Publication Date : 12-06-2012


Foreign tour operators acknowledged that Thailand's popularity is on the rise and that it still remains a favourite regional destination, but they say problems in the Kingdom remain widespread and stand to hurt tourist sentiment.

These problems include political uncertainty, cheating practices among service operators and illegal taxi drivers who not only charge higher fares but also behave badly with foreigners. Some operators are calling on the government to find solutions for this before the country loses its good image.

The tour operators from India, Russia and China were speaking at Thailand Travel Mart Plus 2012 held by the Tourism Authority of Thailand (TAT) last week. More than 473 tour agencies from 60 countries participated in the event.

Sameer Whig, director of New Delhi-based Samaara Travels, said the Kingdom remained popular as a holiday destination, with the number of Indians coming to Thailand rising annually thanks to a booming economy. Last year alone, his firm brought 4,000 people here.

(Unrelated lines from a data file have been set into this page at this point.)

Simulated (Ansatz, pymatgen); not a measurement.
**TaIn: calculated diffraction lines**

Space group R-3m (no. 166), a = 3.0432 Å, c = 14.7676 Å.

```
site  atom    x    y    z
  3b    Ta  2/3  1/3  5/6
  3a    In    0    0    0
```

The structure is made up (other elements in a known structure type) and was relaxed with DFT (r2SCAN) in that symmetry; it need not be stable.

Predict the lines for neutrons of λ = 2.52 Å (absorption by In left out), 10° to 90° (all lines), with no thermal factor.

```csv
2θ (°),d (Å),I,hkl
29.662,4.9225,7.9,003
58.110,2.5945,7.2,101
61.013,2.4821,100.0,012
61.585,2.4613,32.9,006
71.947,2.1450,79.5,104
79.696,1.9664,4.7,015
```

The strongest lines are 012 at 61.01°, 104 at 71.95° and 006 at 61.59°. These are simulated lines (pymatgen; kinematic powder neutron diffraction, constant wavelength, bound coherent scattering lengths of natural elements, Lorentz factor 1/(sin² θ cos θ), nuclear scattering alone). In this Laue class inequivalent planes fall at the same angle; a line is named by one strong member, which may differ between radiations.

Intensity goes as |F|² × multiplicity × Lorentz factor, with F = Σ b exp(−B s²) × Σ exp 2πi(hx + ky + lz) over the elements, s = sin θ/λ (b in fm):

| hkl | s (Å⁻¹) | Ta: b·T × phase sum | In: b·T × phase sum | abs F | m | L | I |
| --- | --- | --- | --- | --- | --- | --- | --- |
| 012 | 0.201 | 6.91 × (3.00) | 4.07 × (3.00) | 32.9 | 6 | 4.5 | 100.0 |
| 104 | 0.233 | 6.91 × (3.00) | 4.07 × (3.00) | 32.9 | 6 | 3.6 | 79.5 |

Though the most popular destinations are Bangkok and Pattaya, Koh Samui, Chiang Mai and Phuket are also catching up. Most travellers from India come here for the nightlife, shopping and leisure activities, with travel packages costing at least US$500 (15,900 baht) for about six to seven nights on average.

Whig said his clients complained about having trouble with local service operators, especially from criminal gangs in Pattaya. For instance, he said, tourists rent jet skis from local operators but end up paying large amounts for damage that they have allegedly made to the equipment. He said these jet-ski operators worked hand-in-hand with the tourist police. He also complained about illegal taxi drivers harassing tourists at Suvarnabhumi International Airport.

Liu Feng, CEO of Yunnan Comfort Tourism Group, said his company's biggest problem was that local operators did not provide services according to the agreements signed. He said the government should set service standards.

TAT has been working hard to standardise the tourism industry by classifying the quality of service provided by local operators, ranging from food to hotels. It is most likely that local operators might have downgraded their services, resulting in them breaking their agreements with the Chinese tour operators, a source said.

Last year, his company brought 100,000 Chinese tourists to Thailand and this number is expected to grow by 5 to 10 per cent. The major destinations for Chinese tourists are Bangkok and Pattaya, with Phuket, Chiang Mai and Krabi fast catching up.

Kondratyuk Ksienia, manager of Primoravtotrans based in Moscow, said the biggest problem her clients faced was the lack of information in the Russian language, which prevented them from exploring new places in the country. She said most tourists from Russia booked two-week package tours to Thailand, Singapore and Malaysia, and many visited the Kingdom to enjoy the beaches.